Again, Jesus is emphasizing throughout this chapter the importance of forgiving people. Our motivation and strength to forgive can only come from the cross – understanding and knowing how much God has forgiven us. If we think we are the slave who owes $100 – you are making a big mistake and missing the point of the story – all of our debts to God are enormous – Each one of us owes a great debt to God and He has forgiven it all through the cross. His blood was shed for our sins – and it was all taken away.
It is in knowing that and remembering – that when we are offended, we should first go to the cross. Go to the understating of how Christ’s blood shed for you has forgiven your sins. This will completely and radically change your approach to people who offend you. That is what Jesus is getting at.
Back to Proverbs – we have been looking at wisdom through the Proverbs
Strife and Contention
He doesn’t like these things – an abomination:
16 There are six things which the LORD hates, Yes, seven which are an abomination to Him: 17 Haughty eyes, a lying tongue, And hands that shed innocent blood, 18 A heart that devises wicked plans, Feet that run rapidly to evil, 19 A false witness who utters lies, And one who spreads strife among brothers.
Wow – the spreading of strife and contention and division is something God hates and is an abomination to Him. There are overt ways to spread strife – but there are also subtle ways – like when we get someone on our side against another person. Anytime we do that, we are spreading strife.
It is like, we don’t like them, we don’t like what they did – and getting others to believe that too.
A perverse man spreads strife, And a slanderer separates intimate friends. (Pro 16:28 NAU)
When we think of someone perverted, we think they have done really gross stuff – and that is spreading of strife – a really gross sin.
For lack of wood the fire goes out, and where there is no whisperer, quarreling ceases. (Pro 26:20 ESV) Gossip – talking behind someone’s back – must cease.
Like charcoal to hot embers and wood to fire, So is a contentious man to kindle strife. (Pro 26:21 NAU)
One given to anger stirs up strife, and the hothead causes much transgression. (Pro 29:22 NRS)
Anger is a natural emotion – it is not evil or good. The emotion itself. But it can quickly move to evil. It is an emotion that is really quick.
Paul said – be angry and do not sin – so there is a way to do that. But anger is hard to control and it is quick to launch itself into evil.
James – quick to hear; slow to speak; slow to anger. Anger that moves quickly is always anger that moves to sin. Any time in anger you speak quickly or act quickly – you can bet sin is following.

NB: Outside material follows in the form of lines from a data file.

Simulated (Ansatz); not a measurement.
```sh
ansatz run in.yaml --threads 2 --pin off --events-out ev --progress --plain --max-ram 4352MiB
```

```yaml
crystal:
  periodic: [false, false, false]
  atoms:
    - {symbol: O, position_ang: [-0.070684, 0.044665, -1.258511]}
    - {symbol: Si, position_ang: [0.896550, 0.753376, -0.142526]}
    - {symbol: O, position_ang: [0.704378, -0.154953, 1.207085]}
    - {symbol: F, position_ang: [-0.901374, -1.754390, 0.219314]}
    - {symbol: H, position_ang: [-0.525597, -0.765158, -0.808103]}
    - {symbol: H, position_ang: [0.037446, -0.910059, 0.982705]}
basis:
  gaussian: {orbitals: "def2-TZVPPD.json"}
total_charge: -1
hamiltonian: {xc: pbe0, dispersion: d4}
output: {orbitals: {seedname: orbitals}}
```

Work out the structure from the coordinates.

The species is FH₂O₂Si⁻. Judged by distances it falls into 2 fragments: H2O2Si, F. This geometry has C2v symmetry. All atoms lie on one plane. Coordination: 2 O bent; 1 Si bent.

Let me say – this does not relate to self-preservation or the protection of another. If your kid is running out toward the street – you don’t just say – Oh darling, a car cometh, please stoppeth – You YELL!
An offended friend is harder to win back than a fortified city. Arguments separate friends like a gate locked with bars. (Pro 18:19 NLT)
I have found, and you have too, it is very easy to offend when arguing our position or point of view. It is easy to offend. We have to be careful. I think many of the offenses in our culture come from people arguing their point of view. We have to be careful - whether it is a theological argument, the volume of music, or the color of carpet – whatever it is, we have to be careful in how we express our point of view. How we argue our case – because it is just too easy to offend.
Like one who grabs a stray dog by the ears is someone who rushes into a quarrel not their own. (Pro 26:17 TNIV)
In one little warning – don’t take up another’s cause too quickly. Help the person go talk to the person they need to talk to – don’t pick up their cause. Because one person tells their story until another comes and tells their side of it. And it can be like they weren’t even in the same room.
In any situation where two people are in a relationship, there will be disagreements. When you get 100 people in a community – just multiply the disagreements.
I want to talk about how to disagree well – how to have a healthy argument – how to have a good fight – there are just points:
Discuss the conflict as soon as possible.
Conflict ignored does not go away – it grows until it solidifies in our souls and becomes part of us. All of us know of conflicts we didn’t deal with that just festered – and became more and more unhealthy until it had to be dealt with and everything breaks loose.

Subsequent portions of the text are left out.